With the insights of Andrew and Kevin, the committee reviewed and discussed the new letter of the President of the USCCB (Cardinal George) to president-elect Obama on the FOCA (abortion) legislation. While recognizing the validity of the arguments presented in the letter, some question the advisability of issuing it at this precise moment with such a narrow focus. Cardinal George was recognized as helping to “tone down” the document to be less adversarial as a first communication to the new president-elect. The committee did not review the simultaneous letter on the economy.

.

JPIC Office:

Immigration (George): the informational e-mails sent out are appreciated. George is seeking suggestions about how to expand the action-response base specifically to immigration issues. A recommendation was to send out an initial call for names through the superiors’ network (Sr. Ann), for the superiors to bring to their district or house members for OMIs or persons in their parish or other ministry who are willing to work on immigration issues

Other topics presented were the Interfaith Funders update (try to get funding from major foundations, try to get diverse community organizations to cooperate more), the financial meltdown (stockholder resolutions addressing various aspects, possibility of historic international-finances restructuring), immigration issues (discussed elsewhere), mineral-extraction companies (trying to get some local OMIs involved where company headquarters are). The national office has hosted OMI interns/colleagues from other provinces for several weeks or months: Joseph Gomes OMI (Bangladesh; Tomas Vyhnalek OMI (Czech Republic); JJ Bernard OMI (Sri Lanka)

Website ( and action alerts: Christina demonstrated the site to the committee (format improvement, links, introducing Spanish page). The members congratulated her on the impressive progress of the site. Suggestions from committee members included developing a printed bookmark (English/Spanish) to make the website known, to have our ministry websites link to this site, to provide a printable two-pager (one sheet, perhaps English-Spanish) along with action alerts to facilitate their distribution in ministry sites, to send out a monthly e-mail reminder (with an opt-out) to check the website to all province members. 172 people are currently on the e-mail action-alert list (put all province members on the list with an opt-out?). It was noted that phone calls are the best way to respond to action alerts, and that faxes get more attention than e-mail clicks; contacting the local office of congress persons is more effective than just contacting their D.C. office.

GS-JPIC (Seamus).

With a new director, Camille Piche OMI, finally appointed, Seamus has agreed to be associate director for the near future. Sri Lanka remains a central concern (OMIs are the largest religious presence there). The new GSJPICElectronic Newsletter format has been improved thanks to U.S.-province novice David Uribe. A basic Catholic-social-teaching course has been given inter-congregationally to religious congregations’ membership (including OMIs) in various world regions. SEDOS in Rome is sponsoring a May 12-16, 2009, “Creation at the Heart of Mission” conference in Assisi. The international OMI Mission Committee is planning a conference on migration in Toronto next June (Bob Wright is among the invitees).

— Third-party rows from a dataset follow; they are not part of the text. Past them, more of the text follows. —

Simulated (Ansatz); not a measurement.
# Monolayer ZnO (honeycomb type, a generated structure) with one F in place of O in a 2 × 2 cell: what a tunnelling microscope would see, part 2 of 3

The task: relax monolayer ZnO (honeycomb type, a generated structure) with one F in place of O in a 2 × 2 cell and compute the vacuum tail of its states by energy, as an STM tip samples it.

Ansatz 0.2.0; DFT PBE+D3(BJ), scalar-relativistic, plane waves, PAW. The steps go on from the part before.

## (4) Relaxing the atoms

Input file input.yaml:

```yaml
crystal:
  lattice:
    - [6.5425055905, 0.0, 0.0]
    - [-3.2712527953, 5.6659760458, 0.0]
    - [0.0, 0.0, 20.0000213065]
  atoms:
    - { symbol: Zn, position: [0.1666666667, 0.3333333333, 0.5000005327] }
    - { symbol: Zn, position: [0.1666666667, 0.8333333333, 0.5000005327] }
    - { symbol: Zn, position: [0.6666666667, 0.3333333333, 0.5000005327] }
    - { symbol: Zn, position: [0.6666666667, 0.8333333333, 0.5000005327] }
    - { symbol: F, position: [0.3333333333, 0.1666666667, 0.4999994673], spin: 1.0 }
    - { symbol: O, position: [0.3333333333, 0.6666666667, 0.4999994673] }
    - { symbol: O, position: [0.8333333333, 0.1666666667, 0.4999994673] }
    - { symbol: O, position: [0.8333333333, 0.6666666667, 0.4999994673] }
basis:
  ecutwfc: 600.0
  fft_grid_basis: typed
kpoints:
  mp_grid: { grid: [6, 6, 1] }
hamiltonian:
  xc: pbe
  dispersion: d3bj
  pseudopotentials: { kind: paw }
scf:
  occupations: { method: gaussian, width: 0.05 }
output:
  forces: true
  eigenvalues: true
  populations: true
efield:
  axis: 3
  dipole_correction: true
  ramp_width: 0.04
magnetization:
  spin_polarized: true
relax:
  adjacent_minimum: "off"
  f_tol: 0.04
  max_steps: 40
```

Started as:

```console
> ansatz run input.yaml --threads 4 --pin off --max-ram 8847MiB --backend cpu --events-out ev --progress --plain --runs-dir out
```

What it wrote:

World Social Forum. Belem, Brazil, January 27-February 1, 2009. The committee made recommendations for a U.S. delegate or two.

United Nations (Daniel):

VIVAT is discussing how to be better connected with congregational grassroots, to the mutual benefit of both ends. There is good support from congregational leaderships. There has been a lot of work with indigenous peoples’ communities (instrumental in getting Declaration of Indigenous Peoples’ Rights passed) and financing for development and eradicating poverty. Daniel also facilitates contacts of visitors, OMI and otherwise, with UN offices. NGOs will be reviewing the effectiveness of their recommendations to the General Assembly in hopes of improving outcomes.

Ecology

OEI (Maurice): Stephen Cook and Gail Battle attended the August Earth Literacy Program. Maurice preached the annual OMI retreat in Malibu and preached to Oblates assembled at Arnprior in Canada. He has recently been a resource to an increasing energy around greening their operations by the Belleville ministries, due especially to some new hires at the shrine and MAMI. There has been a greater interconnect with novices this year.

Parish Eco-Mission (Darrell): Darrell explained the themes and process he uses. He continues to receive very positive feedback. Suggestions made to him included establishing ongoing direct contact with parish eco-committee coordinators (along with the pastors). Two of his recent invitations came through the JPIC website. Christine invited him to make use of the possibilities.

OST has two new hires with primary ecological expertise, and a new team-taught course on Earth Our Home is being offered this spring. Committee members asked about a distance- learning possibility for this course.

Bernard Jesuratnam OMI. Bernard shared about his justice and peace ministry in Sri Lanka as an advocate for the Tamil people, placing it in historical context; his arrest and consequent exile to the Philippines where he is doing similarly dangerous work in a conflictive region; he is currently visiting DC where he has been meeting with the Oblates and doing research..

Province Investment Principles and Corporate Social Responsibility.

Should we encourage a dialogue of a few JPIC committee members with the OMI investment committees around investment policies? Some issues: passive or active management? exclude certain companies due to bad social impact (e.g., weapons of mass destruction, abortion) and/or invest primarily in companies with good social impact? Have socially responsible investors who have retained a minimum amount of stock in “bad” companies in order to file shareholder actions had any impact with such filings, or should we just divest ourselves completely? Committee members shared about local impacts of the current financial meltdown: longstanding solid businesses can’t obtain adequate loans, grants to non-profits diminishing, social-service agencies are seeing contributions decline but on the positive side staff is more stable (don’t risk not finding another job).

Social Investment Funds (Seamus):

Seamus talked briefly about the current financial crisis and the impact that it is having on all investors. He also offered updates on the Isaiah Fund (New Orleans), OIP investment in Shared interest focusing on South Africa and Oikocredit. The Oblates are regularly receiving returns on these investments, unlike the results that are being realized through other equity investments.

Stephen Cook comments: Hopes to develop an interface of the OMI USA site with the JPIC site; inherited the OMI youth site ( from the Australian Oblates, and this can be populated with good items from the JPIC site; has been tasked to produce a biweekly newsletter to the men of the province, which will have a JPIC section; will seek to connect Oblate Media and Oblates magazine (Belleville) to JPIC items.

Spring 2009 meeting: it was decided to have an in-person rather than conference-call meeting. The dates selected are April 29, 1:30 PM – April 30, 4 PM, somewhere in the middle of the country (Chicago, Belleville, San Antonio). Seamus will work on determining the site.

Evaluation. Members found the meeting to have been productive, informative, encouraging.